1. Right from Ray on a graveled county road to the WILLIAM SIMPSON FARM HOME, 8 m., where there is an unusual Collection (open) of South African oddities, collected by Simpson, a Scotchman, who during several years there obtained animal skins, beads, heads, and horns from the natives.
2. Left from Ray on a dirt graded county highway to the junction with another road, 10 m.; L. here to the first Well and Derrick of the Big Viking Oil Company, on the Nesson Flats, 17 m., a level bench just above the Missouri River opposite the mouth of TOBACCO GARDEN CREEK (see Tour 10). Interest in a prospective oil field here led to a 40-day $25,000 survey and the expenditure of $195,000 in test well drilling by the Standard Oil Company of California in 1937. More than 200,000 acres in oil leases were taken up in the vicinity, and the company plans (1938) to expend another $200,000 before completing the test drilling.

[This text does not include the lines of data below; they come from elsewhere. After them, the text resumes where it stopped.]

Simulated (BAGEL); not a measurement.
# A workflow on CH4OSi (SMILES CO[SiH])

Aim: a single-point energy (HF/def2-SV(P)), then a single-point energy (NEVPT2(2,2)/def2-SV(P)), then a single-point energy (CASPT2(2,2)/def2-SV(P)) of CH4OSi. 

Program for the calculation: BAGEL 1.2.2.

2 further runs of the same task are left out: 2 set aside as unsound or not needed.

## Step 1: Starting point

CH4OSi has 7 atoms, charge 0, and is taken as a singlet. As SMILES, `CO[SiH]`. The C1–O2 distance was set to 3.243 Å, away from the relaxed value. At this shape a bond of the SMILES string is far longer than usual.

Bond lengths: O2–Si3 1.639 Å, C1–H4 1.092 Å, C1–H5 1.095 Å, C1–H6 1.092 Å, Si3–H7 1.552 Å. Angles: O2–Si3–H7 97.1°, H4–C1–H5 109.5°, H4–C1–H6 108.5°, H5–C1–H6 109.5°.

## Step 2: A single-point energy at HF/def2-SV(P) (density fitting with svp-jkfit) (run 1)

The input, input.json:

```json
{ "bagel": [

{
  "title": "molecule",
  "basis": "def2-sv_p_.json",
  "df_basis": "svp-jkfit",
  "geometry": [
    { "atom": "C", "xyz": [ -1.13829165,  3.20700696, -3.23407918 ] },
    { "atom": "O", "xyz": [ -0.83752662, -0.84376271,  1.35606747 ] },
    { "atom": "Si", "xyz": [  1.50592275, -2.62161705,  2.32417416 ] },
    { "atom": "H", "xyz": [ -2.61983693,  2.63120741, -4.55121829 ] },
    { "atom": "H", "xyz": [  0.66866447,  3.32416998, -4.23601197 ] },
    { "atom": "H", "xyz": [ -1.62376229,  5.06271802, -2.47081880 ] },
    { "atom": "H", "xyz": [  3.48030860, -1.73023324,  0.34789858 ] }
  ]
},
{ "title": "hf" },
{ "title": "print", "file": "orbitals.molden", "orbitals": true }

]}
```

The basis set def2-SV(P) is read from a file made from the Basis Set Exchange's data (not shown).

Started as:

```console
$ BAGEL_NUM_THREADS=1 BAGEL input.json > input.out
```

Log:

Opposite Nesson Flats near the mouth of Tobacco Garden Creek an attack upon a river steamer was made by a Sioux war party July 7, 1863. The Sioux, goaded to hostility by repeated violations of treaties and corrupt handling of annuity goods by governmental agencies, had met the Robert Campbell at Fort Pierre, S. Dak., to ask for the goods due them. When Samuel M. Latta, Indian agent in charge of distribution of the boat's cargo—a newcomer in the Indian service, arrogant and none too scrupulous—withheld one-third of the goods, the Indians vowed to follow the boat up the river to Fort Benton, its destination. For 600 miles they harassed the steamer, pouring shots into it at every vantage point, attacking the crew at each woodyard, and making life miserable for all on board.
At that time the river at the mouth of Tobacco Garden Creek was quite narrow, and the Indians chose this spot for a massed attack. Joseph LaBarge, captain of the Robert Campbell, realizing the hazards of steaming through this point, made his boat fast to the opposite bank to prepare for a parley. The Sioux sent word that they wanted no trouble, only the annuity goods due them. Latta, however, refused to give up the goods, and suggested sending a yawl ashore to negotiate with the Indians. The Sioux consented, provided Latta came ashore. He, in turn, agreed to go, but when the yawl was ready he became conveniently ill in his cabin.
The yawl went ashore and had hardly landed when the Indians, angered by Latta's perfidy, attacked the crew. Three were killed and another wounded before the crew of the steamer opened fire, killing 18 Indians and 20 horses. The slain white men were buried next day on a bluff opposite the mouth of the Little Muddy Creek, where the city of Williston now stands (see below).
WHEELOCK, 342 m. (2,387 alt., 115 pop.), named for Ralph W. Wheelock, an editorial writer on the Minneapolis (Minn.) Tribune in the early 1900's, is the highest point of elevation on the G. N. Ry. in North Dakota.
Left from Wheelock on an improved dirt road to the junction with an unimproved dirt road, 5 m.; L. here 3 m. to HUNGRY GULCH, a pleasant ravine on Tobacco Garden Creek. From the base of one hill bubbles a spring of clear water, and level areas under clumps of trees invite picnic spreads on the banks of the creek. Along the stream is a deposit of "fool's gold", or pyrite, which in 1902 had gold prospectors agog in anticipation of wealth. The story is told that, in the rush to stake claims here, James Moorman, on whose land the "strike" was made, was the only person to benefit. He made a substantial profit selling the hungry prospectors his small stock of flour, in the form of pancakes, at exorbitant prices. When the supply was exhausted and appetites still were not satisfied, Moorman told them he would peel bark from the trees for them to eat. The ravine has since been known as Hungry Gulch.
South of the junction with unimproved road to SEVEN MILE HILL, 7 m., a large, fairly level elevation over which passed the old trail used by fur traders, soldiers, and travelers between Bismarck and Williston. Blue Buttes, prominent peaks in the Badlands across the Missouri, are visible in the SE. on a clear day; N. and E. is an expanse of prairie; and to the S. and W. the Missouri, with its wooded banks and lowlands, winds to the horizon. Near the foot of the hill is Cusac Springs Farm (R), where a skirmish apparently unrecorded in military annals—possibly between Indians and soldiers—took place near a spring. Rifle pits are still visible, and rifle shells and human bones have been found in them.
EPPING, 348.5 m. (2,224 alt., 183 pop.), named for Epping, in England, lies on the southern slope of one of the many rolling hills of the prairie.